Scrap fixed election date law: N.B. expert
Last Updated: Monday, September 6, 2010 | 5:01 AM ET
By Daniel McHardie, CBC News
Don Desserud, a political scientist at the University of New Brunswick, argues fixed election dates have not brought the promised advantages. (CBC)A political scientist says New Brunswick's experiment with a fixed election date has been a failure and should be scrapped.
Several governments across Canada, including the federal government, have adopted four-year fixed terms.
Proponents argue that fixed terms remove built-in advantages for the incumbent government, levelling the playing field for all political parties in an election campaign.
But Don Desserud, a political scientist at the University of New Brunswick in Saint John, writes in an election analysis for CBC News that for any advantages the new system has brought, it has created additional headaches.

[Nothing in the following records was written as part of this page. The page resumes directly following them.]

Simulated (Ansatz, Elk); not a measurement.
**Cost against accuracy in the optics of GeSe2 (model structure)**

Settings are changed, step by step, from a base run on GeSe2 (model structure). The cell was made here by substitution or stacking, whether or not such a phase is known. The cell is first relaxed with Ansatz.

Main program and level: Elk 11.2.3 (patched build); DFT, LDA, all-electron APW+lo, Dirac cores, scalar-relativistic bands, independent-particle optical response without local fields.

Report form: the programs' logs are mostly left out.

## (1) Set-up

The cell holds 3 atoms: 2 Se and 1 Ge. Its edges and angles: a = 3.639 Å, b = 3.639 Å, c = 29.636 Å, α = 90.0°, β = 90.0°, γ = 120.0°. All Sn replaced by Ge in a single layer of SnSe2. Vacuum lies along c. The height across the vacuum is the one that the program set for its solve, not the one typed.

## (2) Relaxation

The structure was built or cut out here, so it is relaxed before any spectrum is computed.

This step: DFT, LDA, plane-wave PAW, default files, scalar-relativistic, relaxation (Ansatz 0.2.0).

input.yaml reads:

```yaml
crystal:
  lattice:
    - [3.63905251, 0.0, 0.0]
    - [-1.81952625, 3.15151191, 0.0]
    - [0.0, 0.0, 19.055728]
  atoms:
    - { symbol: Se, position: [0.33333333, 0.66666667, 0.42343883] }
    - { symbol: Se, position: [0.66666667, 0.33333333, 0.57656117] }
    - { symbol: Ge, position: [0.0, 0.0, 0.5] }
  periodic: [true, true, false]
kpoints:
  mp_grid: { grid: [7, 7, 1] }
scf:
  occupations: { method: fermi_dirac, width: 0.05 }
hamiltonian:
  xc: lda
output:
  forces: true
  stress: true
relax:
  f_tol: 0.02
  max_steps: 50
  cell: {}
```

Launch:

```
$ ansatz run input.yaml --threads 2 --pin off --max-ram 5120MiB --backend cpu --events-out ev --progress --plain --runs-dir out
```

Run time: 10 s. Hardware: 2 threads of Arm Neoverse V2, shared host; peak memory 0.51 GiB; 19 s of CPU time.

"Fixed-date elections make election planning more convenient. However, the price we are paying for this convenience is a system that favours the party in power and serves only to convince the voting public that elections are horrendously boring and nasty affairs," Desserud writes.
"The old system has its faults, but surely those faults can be corrected. I think we should return to the old system."
New Brunswick voters are heading to the polls on Sept. 27, the first Monday four years after the last election.
The election writs were automatically issued Aug. 26 at 12:01 a.m. and did not require the traditional visit by the premier to the lieutenant governor's residence to ask for the legislature to be dissolved.
Premier Shawn Graham's Liberal government approved the fixed-election date law, but it had been an earlier commitment by then-premier Bernard Lord.
Lord abandoned the fixed election date to go to the polls early in 2006, but his Progressive Conservatives eventually lost to Graham's Liberals.
More power
New Brunswick's fixed election date law has created more advantages for incumbent governments, not fewer, according to political scientist Don Desserud. (CBC)Supporters of a fixed election date have insisted the new system helps opposition parties because it removes the ability of the governing party to engineer an election at the time most politically advantageous to it.
Desserud says this has not always worked. For instance, former premiers Lord, in 2006, and Camille Theriault, in 1999, both lost despite choosing to go to the polls before they had to. And now parties are in a perpetual campaign and that does not help smaller ones.
Political parties can only spend $2,000 in pre-writ expenses in each riding, but governments have the ability to travel around in the "phoney campaign" period, making funding announcements that are fully paid by taxpayers.
"During the phoney campaign, separating normal government communication from party campaigning is extremely difficult, if not impossible. The opposition parties do not have the same luxury," he writes.
Uninspiring debate
Knowing the exact date of the next election four years in advance was also supposed to give political parties the ability to put in place a solid election platform. Desserud said the political discourse so far in New Brunswick's 2010 campaign has not achieved any new heights.
"Certainly, neither the PCs nor the Liberals have managed to present anything approaching a vision for the province or a plan to deal with the growing list of serious and difficult issues that the province faces," he writes.
"And by the way, saying that whatever you decide to do, you will first consult the public or strike a commission, is not a replacement for leadership or vision."
The only advantage that fixed election dates have brought the province is the ability for parties to recruit candidates easier because they can plan better.
But the political scientist said there is no objective way to determine whether there is a better roster of candidates running for the political parties in 2010 than in previous elections.